Scramble obfuscate in openvpn

Now, I use Raspberry Pi 4 Model B and install OpenWrt 22.03.3. openvpn-openssl 2.5.7-3

I use strongVPN and i'd like to use scramble obfuscate password option in openvpn. Does anyone know how to install openvpn xor patch or ipk to install?

I am looking into it and just compiled the patch in for myself but have yet to test.

Do you still need it?

I just compiled with the patches compiled in and it works, a DDWRT client (which also has the scramble option) can connect to my OpenWRT OpenVPN server which now also has the scramble option.

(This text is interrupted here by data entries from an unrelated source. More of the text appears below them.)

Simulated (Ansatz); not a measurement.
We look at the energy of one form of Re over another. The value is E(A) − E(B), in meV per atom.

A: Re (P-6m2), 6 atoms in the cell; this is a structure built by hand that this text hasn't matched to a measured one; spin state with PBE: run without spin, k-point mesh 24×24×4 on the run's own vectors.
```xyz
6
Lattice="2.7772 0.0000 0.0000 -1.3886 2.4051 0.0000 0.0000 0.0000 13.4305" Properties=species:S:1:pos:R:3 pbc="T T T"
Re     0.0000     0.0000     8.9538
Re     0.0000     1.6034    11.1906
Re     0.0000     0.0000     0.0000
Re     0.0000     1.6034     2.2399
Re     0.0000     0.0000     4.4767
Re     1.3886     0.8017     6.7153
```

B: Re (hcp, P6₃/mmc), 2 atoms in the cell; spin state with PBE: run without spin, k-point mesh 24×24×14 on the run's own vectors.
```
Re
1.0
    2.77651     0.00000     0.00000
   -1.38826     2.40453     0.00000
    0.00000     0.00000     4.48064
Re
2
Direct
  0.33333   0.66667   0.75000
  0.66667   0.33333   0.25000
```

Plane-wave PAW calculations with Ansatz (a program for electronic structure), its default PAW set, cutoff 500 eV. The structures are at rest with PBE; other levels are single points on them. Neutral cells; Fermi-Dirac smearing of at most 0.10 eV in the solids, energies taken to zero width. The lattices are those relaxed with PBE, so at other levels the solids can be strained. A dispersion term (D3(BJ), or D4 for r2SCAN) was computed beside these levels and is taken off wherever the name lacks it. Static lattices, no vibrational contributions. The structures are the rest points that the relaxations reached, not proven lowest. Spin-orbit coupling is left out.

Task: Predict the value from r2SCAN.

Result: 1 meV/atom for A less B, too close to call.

You should be able to also use this for an OpenVPN client and connect scrambled to VPN providers which support the scramble option e.g. StrongVPN, TorGuard, IPvanish etc. to circumvent firewalling.

Note the scramble option is not compatible with DCO.
So when we switch to OpenVPN 2.6.x (which has DCO) you should add to the make file:
--disable-dco

If someone is interested please drop me a line :slight_smile:

Hello . Thanks for the answer. Please tell me where you can download and check how your assembly works?

Will do shortly, going away for the remainder of the day

Still doing some tidying up but here you go:

Great work on the patch

Can you point me towards a guide for compiling this patch in to Openvpn. I'm struggling to find a guide out there that is clear. I'm running a gl.inet router flashed with OpenWRT 23.05

Openwrt has really good instructions to compile from source.
I use Ubuntu 22.04 LTS and build for my R7800, EA8500 and Dynalink DL-WRX36.

See the openwry wikis:

https://openwrt.org/docs/guide-developer/toolchain/use-buildsystem.

Thanks for the info. When I compile openwrt if I have your patch in the location described does that then get compiled into the openvpn package?

Yes exactly, the patches are executed automatically by the build process.

Great I’ll give it a go!

Progressing well, Can you tell me for the build to I just select the first 3 options in the makeconfig?

Kind Regards

Followed these step arfter building the system on a Ubunto docker image

Download and update the sources

git clone https://git.openwrt.org/openwrt/openwrt.git
cd openwrt
git pull

Select a specific code revision

git branch -a
git tag
git checkout v21.02.3

Update the feeds

./scripts/feeds update -a
./scripts/feeds install -a

Configure the firmware image and the kernel

make menuconfig
make -j$(nproc) kernel_menuconfig

Build the firmware image

make -j$(nproc) defconfig download clean world

I'm getting an error during ./scripts/feeds install -a

make -s -C scripts/config mconf: build failed. Please re-run make with -j1 V=s or V=sc for a higher verbosity level to see what's going on
make: *** [/openwrt/include/toplevel.mk:107: scripts/config/mconf] Error 1

I can still go on to menuconfig and pick the top 3 options. However make -j$(nproc) kernel_menuconfig will finish in error

make -r toolchain/install: build failed. Please re-run make with -j1 V=s or V=sc for a higher verbosity level to see what's going on
make: *** [/openwrt/include/toplevel.mk:232: toolchain/install] Error 1

All sorted my VM storage was too small and was running out of space when compiling. Had a heart attack when I found Luci wasnt loading. Then realised it wasn’t compiled by default.

Just re compiling to include openvpn for the patches and mini DLNA as the compiled bin is a slightly different kernel to mini DLNA that’s downloadable through the software store.

Thanks for all your help

I am not a compiling expert but after:
git pull
I do
./scripts/feeds update -a && ./scripts/feeds install -a
I noticed that that sometimes gives an error and then I run it a second time that normally does not give an error any more.

After the make menuconfig (I use a diffconfig from earlier builds) I compile in three steps:

make -j $(($(nproc)+1)) download #(-j sets number of CPU's)
make -j $(($(nproc)+1)) toolchain/install #(compile tools and toolchain and then install)
make V=s 2>&1 | tee build.log | grep -i -E "^make.*(error|[12345]...Entering dir)"

Not sure if this is the optimal thing, it certainly is not the fastest but it works for me (I use a VM with only 4 cores available).